Chasing a photon

Question

According to this article, the Theory of Special Relativity holds that if you were chasing a stream of light at half the speed of light, $c/2$, the light's speed relative to you would still be $c$.

Does this hold for any speed below $c$? For example, if you were travelling behind a photon at $0.9999999999\,c$, what would the photon's speed relative to you be?

Also, if you were travelling at $c/2$ and were chasing a particle at $0.9999999999\,c$, what would its speed relative to you be?

What is the equation that is used for this calculation?

Answer 1

Photons always travel at $c$ (not completely true, but a good simplification for this question's purposes). Common sense tells us that if person A running at velocity $v$ is chasing person B with velocity $u$, the velocity of person B with respect to person A ($w$) is:

$$w=u-v$$

But our common sense is misleading, and this equation is only an approximation that works well at low velocities. Special Relativity tells us that the correct equation is actually:

$$w=\frac{u-v}{1-uv/c^2}$$

So let's say that someone's running at velocity $v$ is chasing a photon traveling at $u=c$ with respect to the ground. The velocity of the photon with respect to the runner is:

$$w=\frac{c-v}{1-cv/c^2}=\frac{c(c-v)}{c-v}=c$$

So the photon is still traveling at $c$ with respect to the runner, regardless of how fast he's running.

Answer 2

Yes, this holds for any speed below $c$. Even at $99.9999$% of speed of light you would still perceive photons to travel at c. This is a consequence of the relativistic addition of velocities:

The apparent velocity of an object relative to you is given by $$u^{'} = \frac{u\pm v}{1 \pm \frac{uv}{c^2}}$$

Answer 3

Marco Prins,

This has been proved by the famous Michelson-Morley experiment. Regardless of the velocity of the measurer, the speed of light is always $c$.
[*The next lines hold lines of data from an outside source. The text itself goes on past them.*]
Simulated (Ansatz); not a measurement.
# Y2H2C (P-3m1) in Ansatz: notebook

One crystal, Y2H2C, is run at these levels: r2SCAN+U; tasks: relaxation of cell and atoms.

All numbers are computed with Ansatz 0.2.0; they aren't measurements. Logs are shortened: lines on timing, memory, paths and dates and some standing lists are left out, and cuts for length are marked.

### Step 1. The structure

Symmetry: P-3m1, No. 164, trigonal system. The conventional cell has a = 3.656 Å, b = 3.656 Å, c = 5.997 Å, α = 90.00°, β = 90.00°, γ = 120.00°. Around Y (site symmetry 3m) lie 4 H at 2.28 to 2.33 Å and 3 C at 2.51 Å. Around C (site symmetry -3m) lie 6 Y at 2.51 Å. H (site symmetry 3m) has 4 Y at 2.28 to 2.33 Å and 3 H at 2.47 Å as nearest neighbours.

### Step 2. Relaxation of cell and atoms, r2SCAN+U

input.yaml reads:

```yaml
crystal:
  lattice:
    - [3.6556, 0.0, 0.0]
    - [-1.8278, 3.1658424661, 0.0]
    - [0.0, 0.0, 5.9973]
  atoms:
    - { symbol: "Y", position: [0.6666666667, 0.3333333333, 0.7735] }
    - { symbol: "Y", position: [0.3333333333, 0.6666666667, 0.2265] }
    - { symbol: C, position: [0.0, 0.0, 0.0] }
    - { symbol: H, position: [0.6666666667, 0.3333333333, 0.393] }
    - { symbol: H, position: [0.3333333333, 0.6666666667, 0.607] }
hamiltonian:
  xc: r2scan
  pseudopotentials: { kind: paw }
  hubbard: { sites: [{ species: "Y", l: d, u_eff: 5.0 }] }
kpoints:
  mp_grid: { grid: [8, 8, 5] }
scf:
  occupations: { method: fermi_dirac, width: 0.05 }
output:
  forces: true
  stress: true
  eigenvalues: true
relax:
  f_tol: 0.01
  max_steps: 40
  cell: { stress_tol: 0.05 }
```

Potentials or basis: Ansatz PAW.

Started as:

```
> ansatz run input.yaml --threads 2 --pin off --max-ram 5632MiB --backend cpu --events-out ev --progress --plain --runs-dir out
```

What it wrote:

You need to remember that movement is relative. If you are moving with velocity $V$ relative to another object, than this object is moving with the same velocity relative to you; only the direction is opposite. (It's like when you are sitting in a train, and it suddenly starts to leave the station. For a while you might think it is the station that is leaving ...) If there is no third frame of reference (i.e. Earth), like in space, and the movement is inertial, than there is no way to tell which body is moving and which is stationary. In space there is no absolute reference frame, which you could call absolutely stationary.

Therefore you are always in movement relative to something, and you can easily find objects in space that move with very high velocity relative to you. (Or you are moving with a very high velocity relative to them, because how can you tell?) And yet the speed of light is still measured as exactly $c$ ...

Therefore you do not need any equation for this. You will always measure the speed of light as $c$.

Why? Good question ... :-)